The long settlement of colonialists in South Africa by force of arms has not passed any right to them to own this African land at the expense of its rightful owners. It does not matter how long Europeans have been settlers here. Azania remains the land of African people by right.

LAND! LAND! LAND! There is a lot of talk about land in South Africa today. It looks like some people have been asleep about this important national asset. Others who talk about land today in this country did their part in betraying the land question.

For the benefit of those who are genuinely concerned about this fundamental question I revisit the problem of land dispossession of Africans in South Africa. It stems from a mutilated history, the manipulation of international law and, of course, from those who betrayed the land question in South Africa in June 1955.

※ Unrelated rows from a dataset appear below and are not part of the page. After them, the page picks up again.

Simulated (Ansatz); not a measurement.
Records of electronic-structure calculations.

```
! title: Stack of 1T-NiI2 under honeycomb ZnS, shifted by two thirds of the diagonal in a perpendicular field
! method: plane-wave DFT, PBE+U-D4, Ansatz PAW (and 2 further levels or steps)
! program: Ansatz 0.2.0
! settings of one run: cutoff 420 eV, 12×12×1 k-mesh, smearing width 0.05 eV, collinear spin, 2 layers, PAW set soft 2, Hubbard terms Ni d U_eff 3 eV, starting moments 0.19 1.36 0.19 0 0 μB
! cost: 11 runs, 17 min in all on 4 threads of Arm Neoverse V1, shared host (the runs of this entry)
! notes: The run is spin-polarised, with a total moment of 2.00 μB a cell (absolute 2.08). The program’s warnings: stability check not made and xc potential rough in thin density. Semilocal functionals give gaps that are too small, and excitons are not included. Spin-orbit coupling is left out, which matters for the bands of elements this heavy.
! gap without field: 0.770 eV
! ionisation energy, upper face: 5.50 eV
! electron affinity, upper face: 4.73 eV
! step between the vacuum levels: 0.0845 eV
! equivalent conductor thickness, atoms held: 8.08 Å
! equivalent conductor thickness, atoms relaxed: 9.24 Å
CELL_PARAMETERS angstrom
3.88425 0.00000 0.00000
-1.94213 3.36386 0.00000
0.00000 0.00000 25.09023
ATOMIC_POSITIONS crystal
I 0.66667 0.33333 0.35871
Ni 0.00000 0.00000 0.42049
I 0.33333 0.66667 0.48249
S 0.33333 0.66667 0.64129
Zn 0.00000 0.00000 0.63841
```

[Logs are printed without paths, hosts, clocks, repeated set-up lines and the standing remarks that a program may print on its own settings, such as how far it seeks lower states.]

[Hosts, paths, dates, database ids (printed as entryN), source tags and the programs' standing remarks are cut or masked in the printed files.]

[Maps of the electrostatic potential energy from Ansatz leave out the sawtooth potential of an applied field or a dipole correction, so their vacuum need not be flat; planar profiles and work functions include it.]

I will come to that later. But for now let me state that land dispossession of the African people did not fall from the sky. It formally started with the European Berlin General Act of 26 February 1885.This was at the Berlin Conference. It was when Belgium’s King Leopold reminded his fellow colonialists on the verge of stealing the whole continent of Africa except modern Ethiopia that: “We are here to see how we should divide among ourselves this magnificent African cake.”

From that time seven Western European countries agreed to divide Africa among themselves into “Portuguese” Africa, “Spanish” Africa, “German” Africa, “French” Africa, “Belgian” Africa, “Italian” Africa, “British” Africa. South Africa (Azania) became part of “British” Africa. Somalia, a tiny African country, had the misfortune of becoming “French” Somaliland, “Italian” Somaliland, and “British” Somaliland.

Azania became a “British” territory with four colonies it renamed Cape colony, Natal, Orange Free State and Transvaal. All funny colonial names because Natal means “Christmas Day;” Vasco da Gama had passed through there on 25 December 1497. “Orange Free State”- there are no oranges here. Moreover, a colony could not be “free state” at the same time. Transvaal simply meant “across the Vaal.” This was the name of an African river called Lekoa in the Sesotho language.

The British colonial law which created the union of these four colonies was cited as the Union of South Africa Act 1909. It was passed directly by the British Parliament on 20 September 1909. It excluded and racially discriminated against Africans. Through the Native Land Act 1913, the parliament of these colonial settlers allocated 93% of the African land to themselves. They were numbering 349,837 souls. This colonial parliament allocated the remaining 7% of land to over five million African owners of this African country.

Section 44 of this Union of South Africa Act 1909 stated the qualifications of members of the assembly very clearly. “The Qualifications of Members of Assembly (Parliament)….He must be a British subject of European descent.”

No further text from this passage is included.